Wednesday, April 29, 2009

In recent years I thought it would be fun to be a columnist, and perhaps not a very hard job. However, I have since learned that it’s a lot harder than I thought. Even though I have no editor to report to or deadline to keep, I still find it difficult to come up with a meaningful topic every week. I believe in “quality” rather than “quantity,” which is why there may be lapses between my blog entries.

Since I haven’t come up with any good ideas of my own to write about, I’ll use one of the writing prompts from a new book I recently acquired called "Old Friend from Far Away (The Practice of Writing Memoir)" by Natalie Goldberg.

“Tell Me About the Best Moment You’ve Experienced”

I know most people would say either their wedding day or the day they had their first child, but for me, it was the day my parents came to visit me in England.

I had lived there nearly two years (since getting married to a Brit) and would soon be moving to another city. For my parents, it was their first time “across the pond.” My sister, who had been to England about ten years previously, was tagging along.

My husband and I booked a room at our favorite hotel near the airport (The Travel Inn) and stayed there the night before since we’d have an early morning picking them up from Gatwick. Although it would have been funny to hold a sign, we didn’t think of it in time, so instead just looked for three bleary-eyed Americans and spotted them in no time at all. Hugs all around before heading to Baggage Retrieval to collect their luggage.

After rounding up their suitcases, it soon became obvious that it was going to take some clever maneuvering to fit them all in our tiny little Nissan, as well as making room for 5 adults. My husband, who has always been good with spatial relations, managed to squeeze us all in, though there was a suitcase wedged between my mom, sister, and I in the back seat. It was far from comfortable for the approximately three hour journey back home, but we all managed.

First thing we did after arriving at our semi-detached home in Gloucester, was go out to lunch. I can’t remember if we walked or drove, but we went to a neighborhood pub so my parents could try some real British food. I think my dad might have had curry, and my sister a jacket (baked) potato with beans. I’m not sure what my mom had. I also remember stopping at the small grocer’s next door to pick up some sweet cherries to snack on later.

Since everyone’s appetites were satiated, there was only one other thing to do, have a kip (nap) for the rest of the afternoon. My husband and I stayed up since we weren’t suffering from the jet lag that the others were.

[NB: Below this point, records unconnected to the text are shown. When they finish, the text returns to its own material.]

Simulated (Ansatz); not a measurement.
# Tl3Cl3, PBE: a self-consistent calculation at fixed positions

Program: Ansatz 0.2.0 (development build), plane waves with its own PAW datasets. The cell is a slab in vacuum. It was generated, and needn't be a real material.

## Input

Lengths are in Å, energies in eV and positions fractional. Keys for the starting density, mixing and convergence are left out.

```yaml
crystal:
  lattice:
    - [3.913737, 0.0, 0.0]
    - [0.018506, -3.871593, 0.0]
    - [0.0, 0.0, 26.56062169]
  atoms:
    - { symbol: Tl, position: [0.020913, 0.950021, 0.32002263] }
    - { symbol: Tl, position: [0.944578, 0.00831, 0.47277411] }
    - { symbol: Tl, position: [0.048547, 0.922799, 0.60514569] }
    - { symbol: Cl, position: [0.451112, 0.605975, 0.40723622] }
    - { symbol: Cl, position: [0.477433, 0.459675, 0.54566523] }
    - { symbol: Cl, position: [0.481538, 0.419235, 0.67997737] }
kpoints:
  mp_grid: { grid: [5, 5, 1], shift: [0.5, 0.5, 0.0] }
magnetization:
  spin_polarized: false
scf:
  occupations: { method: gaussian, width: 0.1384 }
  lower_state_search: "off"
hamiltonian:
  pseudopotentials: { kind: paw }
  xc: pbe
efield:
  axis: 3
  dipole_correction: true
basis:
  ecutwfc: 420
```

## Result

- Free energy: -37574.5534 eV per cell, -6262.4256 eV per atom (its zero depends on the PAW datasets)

We stayed in for dinner and I made pasta bake and a salad, proving that I had learned a few useful skills since getting married.

After dinner my sister gave me a belated birthday present she had made for me. It was a little scrapbook featuring the family dog, Comet. It was so sentimental that I just cried – because I missed him so much, and because I was so happy to have my family see me in my new life in this wonderful country.